Into the Woods
Maria A. Windell
University of Colorado, Boulder
The call for this edition of the “Just Teach One” series went out as I was finalizing an “American Novel” syllabus, which was set to open with Charlotte Temple, Wieland, and The Last of the Mohicans. There was nothing too shocking in this framing, which would ask students to think about genre and the tensions between nation’s matriarchal and patriarchal founding literary narratives. But the “Just Teach One” text St. Herbert, A Tale sounded like a perfect bridge from Rowson to Brown and Cooper: a gothic-sentimental novella with an isolated sylvan setting, about “generational tensions surrounding the issue of companionate marriage,” and featuring “an extended portrait of an elderly Cayuga man likely modeled on Logan”? Yes, please! My intention was to use the novella to link questions of sentiment, consent, and companionate marriage to the nation’s gothic (and) American Indian landscapes.
In part because I was using the novella to set the stage for Wieland and The Last of the Mohicans and in part because I wanted to give the students some context for thinking about the character of Ludono, I opened our class on St. Herbert with a brief lecture on the Logan figure in Jefferson’s Notes on the State of Virginia. The students wanted to talk about Ludono—but they were most interested in how his and St. Herbert’s narratives gothicize and re-gender the emotional excesses of Charlotte Temple’s sentimentalism. (In the future I would love to teach “Anna’s” novella in a transatlantic sentimentalism class, where it could be placed alongside not only Charlotte Temple and The Coquette but also Henry Mackenzie’s The Man of Feeling.) My students particularly emphasized St. Herbert’s lack of control (emotionally and patriarchally), Maurisson’s repentance, and Julius’s suicide.
As with other “Just Teach One” texts, the novella also raises questions of filial piety. My students argued that if the “lesson” of Charlotte Temple is for “the young and thoughtless of the fair sex”—to avoid seduction—then the “lesson” of St. Herbert regards parental guidance. In the novella, they observed, parental guidance and interference go equally awry; the narrative shows that parental strictness leads to misunderstandings and unnecessary tragedy. Some students argued that St. Herbert should simply have listened to his father from the start, but the class also noted what vastly different fates befell men (as opposed to women) who refused to heed a parent’s advice.

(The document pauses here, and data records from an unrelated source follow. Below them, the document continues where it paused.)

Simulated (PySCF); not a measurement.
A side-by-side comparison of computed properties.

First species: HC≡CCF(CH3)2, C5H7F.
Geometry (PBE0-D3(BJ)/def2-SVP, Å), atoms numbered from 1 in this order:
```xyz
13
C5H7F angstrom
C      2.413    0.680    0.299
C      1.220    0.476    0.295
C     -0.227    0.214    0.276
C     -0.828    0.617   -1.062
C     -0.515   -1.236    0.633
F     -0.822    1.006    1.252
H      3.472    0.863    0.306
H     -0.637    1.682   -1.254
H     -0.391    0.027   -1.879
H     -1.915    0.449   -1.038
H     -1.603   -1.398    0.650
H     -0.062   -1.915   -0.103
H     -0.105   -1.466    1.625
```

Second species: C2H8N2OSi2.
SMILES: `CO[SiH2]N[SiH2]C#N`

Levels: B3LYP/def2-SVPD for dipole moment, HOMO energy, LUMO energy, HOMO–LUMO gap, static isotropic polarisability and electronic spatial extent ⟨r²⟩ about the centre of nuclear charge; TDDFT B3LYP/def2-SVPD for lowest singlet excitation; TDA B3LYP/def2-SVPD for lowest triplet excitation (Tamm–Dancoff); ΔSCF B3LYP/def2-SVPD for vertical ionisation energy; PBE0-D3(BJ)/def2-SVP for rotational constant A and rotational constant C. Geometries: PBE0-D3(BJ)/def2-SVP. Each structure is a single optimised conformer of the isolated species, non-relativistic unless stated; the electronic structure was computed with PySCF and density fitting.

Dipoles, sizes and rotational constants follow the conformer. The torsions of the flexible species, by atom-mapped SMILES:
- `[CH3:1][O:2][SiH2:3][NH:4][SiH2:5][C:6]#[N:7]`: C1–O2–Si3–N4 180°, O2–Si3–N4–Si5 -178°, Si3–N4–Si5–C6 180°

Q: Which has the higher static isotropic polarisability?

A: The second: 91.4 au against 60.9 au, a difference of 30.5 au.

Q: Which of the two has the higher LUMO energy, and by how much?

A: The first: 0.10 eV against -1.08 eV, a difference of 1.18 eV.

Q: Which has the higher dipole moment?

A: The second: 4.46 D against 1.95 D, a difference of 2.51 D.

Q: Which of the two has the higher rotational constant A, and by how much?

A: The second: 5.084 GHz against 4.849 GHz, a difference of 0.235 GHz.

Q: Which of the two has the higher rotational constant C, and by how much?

Following our discussion students had two further opportunities to engage with St. Herbert: in the first paper and during the final essay exam. The portion of the exam including St. Herbert was a passage identification requiring a paragraph explication. As our class meeting had focused on questions of filial piety, I provided students with the scene in which St. Herbert initially resists his father’s request to marry “the fair daughter of [his] friend Bentley” (7). Many emphasized this scene as continuous with the sentimentalism of Charlotte Temple; some went another step, noting the issue of consent in the early Republic.
The papers were, for me, the most interesting aspect of this project. Only a handful of students decided to take on St. Herbert, but those who did took intriguing approaches. One traced a series of binaries through the novella: wild/civilized, young/old, bliss/melancholy. She argued that these binaries become more and more difficult to deconstruct as the characters in the novella move away from the city and into the New York woods. Another student took up the idea of Ludono as a representative of American Indian culture in the narrative, pairing St. Herbert with The Last of the Mohicans to argue that both texts engage in the discourse of the noble savage to validate colonization of the Americas: Ludono, like the Mohicans of Cooper’s novel, is a worthy companion because he would have been a worthy adversary, and though he has been “tamed” by his grief he shares his knowledge “from nature” with St. Herbert.
Both of these papers offer possible models for future class discussions on St. Herbert. The second in particular suggests that discussions on the novella might be most fruitful were students to read it after both Charlotte Temple and The Last of the Mohicans; if and when I teach this set of texts again I will reorder the syllabus to allow for this. Even as a bridge between Rowson’s and Cooper’s novels, the text was great fun to teach and my students did a great job talking about it.